Published 14 Feb, 2013 08:55am

The heart’s filthy lesson

A few days before this year's Valentine's Day, a couple of billboards began appearing in Karachi asking young people to say no to Valentine's Day because it promoted obscenity and contradicted the teachings of Islam.

The anti-Valentine's Day campaign is the brainchild of the cultural wing of an organisation called Tanzeem-e-Islami (TI).

TI is a non-political Islamic organisation that was formed by Islamic scholar, Dr. Israr Ahmed, in 1957 when as a young member of the fundamentalist Jamat-i-Islami (JI) he resigned from the party after it had decided to take part in Pakistan’s mainstream politics.

The TI functioned as a conventional religious organisation sharing Dr. Israr’s commentaries on the Quran and Hadith with the few followers that it had gathered between 1957 and the late 1970s.

However, TI’s following began to grow after General Ziaul Haq pulled off a reactionary military coup in July 1977.

In 1981 the state-owned Pakistan television channel, the PTV, was asked by Ziaul Haq himself to give Dr. Israr a weekly show.

The show became one of the first in Pakistan in which an Islamic scholar would sit in front of an audience and deliver lectures on Islam.

The first season of the show mostly saw Dr. Israr delivering lectures on his understanding of the Quran, Hadith and the Shariah.

But, alas, as can be expected from most famous religious personalities (of any faith), Dr. Israr too began to add moral and political dimensions to what were once strictly academic religious proclamations.

Since hijabs and burqas were not all that common among middle-class women at the time, in 1982 Dr. Israr approached his show’s producers and exhibited his irritation at seeing ‘uncovered women’ in the audiences that were selected for his TV lectures.

What’s more his irritation in this respect also became the basis for Zia’s Ministry of Information to ask women newscasters, and actresses in TV plays to be ‘modestly dressed’, and with the least amount of make-up.

This was also the period when various women’s organisations were pouring out onto the streets of Lahore and Karachi to protest against what they thought were the Zia regime’s discriminatory and misogynistic policies and laws against women.

But just when these women were being baton-charged by the cops, women newscasters on TV began appearing with dupattas on their heads and no make-up!

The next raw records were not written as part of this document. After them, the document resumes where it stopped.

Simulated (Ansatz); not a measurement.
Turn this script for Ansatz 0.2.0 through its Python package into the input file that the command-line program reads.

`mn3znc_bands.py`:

In TV plays women stopped being shown in western dresses or without a dupatta. In fact, western dresses were only allowed to be worn by men and that too by those playing villainous roles.

The farce did not last long, but Dr. Israr was successful in getting his female audience wrap their dupattas tightly over and across their heads.

In 1983, Dr. Israr began punctuating his lectures on Islam with his thoughts on what he believed was the need of the hour for Muslims around the world: A worldwide caliphate.

It is believed that Zia knew well about Dr. Israr’s ideas about the caliphate and gave permission to PTV to allow the scholar to relate his desire to see the enactment of a modern-day Islamic caliphate.

The idea was to Zia’s liking because it not only gave a kind of religious justification to a dictatorship supposedly based on the dictates of Islam; it also eschewed and undermined any call for restoring liberal democracy in Pakistan.

Emboldened by the fact that he was being given space and a countrywide audience to listen to his ideas about the caliphate, what Dr. Israr did next would put even the wily, Machiavellian Islamist like Zia in a quagmire of sorts.

After making his women audience to wrap their heads up with dupattas (hijabs were still a distant invention in Pakistan), he now wanted to see all women in Pakistan doing the same in public.

But since Zia’s Islamisation project was still relatively new, and Saudi and Iran funded Islamic outfits in Pakistan had yet to develop the kind of roots they did from the late 1980s onwards, the Zia regime could only play around with the convoluted idea of ‘female modesty’ on TV, and that too not without facing constant resistance.

As mentioned earlier, women organisations were protesting against Zia’s laws on the streets but a time came when some women employees of PTV also refused to follow the moral dictates of the regime.

For example, after appearing for a few weeks without make-up, some women newscasters on PTV refused to read the then all-important propaganda package (the main 9’oclock news) called Khabarnama.

The news had begun to be read by two newscasters from 1980 onwards, a woman and a man.

After appearing on the screen without make-up for a few weeks, PTV’s leading women newscasters eventually refused to read the news.

For almost a week, the 9 o’clock news was presented by two men.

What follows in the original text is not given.